Guy Iversen, a 22-year federal public defender and the father of two sons at La Cañada High who were subject to that search, spoke to the board about last year's search.
""Technically, if you don't have justification, that's a kidnapping," Iversen said. "The physical aspertation of a person against their will without justification is a kidnapping."
Iversen contends that the district infringed on student's rights during last year's search.
"When they were separated from their personal belongings against their will — without reasonable suspicion — their constitutional rights were violated," Iversen said.
Iversen said he's been in negotiations with the district for the past three months regarding a potential lawsuit. He said he's happy to work with the district, but he wants three things: He wants remedial sanctions, a written letter of apology to his sons and to be allowed to address La Cañada High's students in an assembly to educate them about their rights.
"If they don't give that to me, I do have a potential lawsuit," Iversen said. "I told them, 'Give me these three things and I'll waive, but I'm not going away without them.'"

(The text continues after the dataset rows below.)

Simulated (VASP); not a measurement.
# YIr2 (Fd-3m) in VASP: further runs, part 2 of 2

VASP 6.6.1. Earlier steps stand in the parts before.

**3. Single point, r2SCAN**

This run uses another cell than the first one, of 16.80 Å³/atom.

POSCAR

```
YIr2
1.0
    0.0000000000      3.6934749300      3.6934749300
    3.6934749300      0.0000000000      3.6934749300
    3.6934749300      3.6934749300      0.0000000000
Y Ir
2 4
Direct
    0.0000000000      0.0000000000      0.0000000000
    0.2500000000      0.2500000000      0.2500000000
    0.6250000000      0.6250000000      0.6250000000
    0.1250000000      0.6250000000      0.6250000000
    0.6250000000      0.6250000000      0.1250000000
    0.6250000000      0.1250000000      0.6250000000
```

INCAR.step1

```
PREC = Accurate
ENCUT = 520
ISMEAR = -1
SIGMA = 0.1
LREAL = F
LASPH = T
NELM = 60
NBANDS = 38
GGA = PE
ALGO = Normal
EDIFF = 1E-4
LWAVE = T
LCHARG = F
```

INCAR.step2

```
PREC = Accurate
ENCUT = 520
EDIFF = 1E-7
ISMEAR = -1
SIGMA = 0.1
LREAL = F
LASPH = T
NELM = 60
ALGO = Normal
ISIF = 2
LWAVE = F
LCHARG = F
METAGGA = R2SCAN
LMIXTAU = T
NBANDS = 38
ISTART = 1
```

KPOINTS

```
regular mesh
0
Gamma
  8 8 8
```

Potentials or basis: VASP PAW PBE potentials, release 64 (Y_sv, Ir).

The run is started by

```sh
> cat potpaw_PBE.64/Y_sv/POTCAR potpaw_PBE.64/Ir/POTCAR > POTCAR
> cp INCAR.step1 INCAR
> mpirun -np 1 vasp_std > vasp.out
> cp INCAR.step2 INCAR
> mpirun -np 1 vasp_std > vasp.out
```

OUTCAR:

"If I was litigious, I would have filed a lawsuit 14 months ago," Iversen said.
"We were made aware those practices weren't legal," said Wendy Sinnette, LCUSD's assistant superintendent of human resources. "This is one of the reasons we're making these revisions."
There were four main changes proposed for the school policy, but these were not accepted for the board's consideration because of concerns about the way they were written.